[PATCH] D47723: [CodeGen] print max throughput for 0-latency insts

Tue Jun 5 03:58:55 PDT 2018

andreadb added a comment.

In https://reviews.llvm.org/D47723#1121600, @spatel wrote:

> Patch updated:
>  Please have a close look at the diffs because I'm not sure how to test all of these paths.
>
> The cases that I see behaving as intended via tests are the recent variant scheduled "xorps %xmm0, %xmm0" and existing non-zero latency cases like:
>  ; ZNVER1-SSE-NEXT:    ldmxcsr -{{[0-9]+}}(%rsp) # sched: [100:?]
>  (those cases are all unchanged, as I think is expected for this patch...but let me know if we want to treat that differently)

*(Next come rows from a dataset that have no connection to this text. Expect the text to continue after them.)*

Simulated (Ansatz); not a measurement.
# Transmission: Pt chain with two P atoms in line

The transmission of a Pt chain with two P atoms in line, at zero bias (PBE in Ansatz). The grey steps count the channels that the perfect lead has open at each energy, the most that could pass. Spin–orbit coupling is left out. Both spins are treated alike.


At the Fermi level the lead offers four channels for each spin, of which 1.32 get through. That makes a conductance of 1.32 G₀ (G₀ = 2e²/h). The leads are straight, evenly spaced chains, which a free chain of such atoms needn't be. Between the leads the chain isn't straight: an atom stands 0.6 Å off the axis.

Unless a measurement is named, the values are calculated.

I think that `IssueWidth/NumMicroOps` should always be the upper bound for the throughput. So, I am of the opinion that we should not restrict this change to zero latency instructions.

> The big logical difference in this patch is that instead of using an Optional, we rely on FP NaN to represent the unknown state. Then, we modify the throughput calcs to account for the cases where no execution resources are specified by using default/max issue widths.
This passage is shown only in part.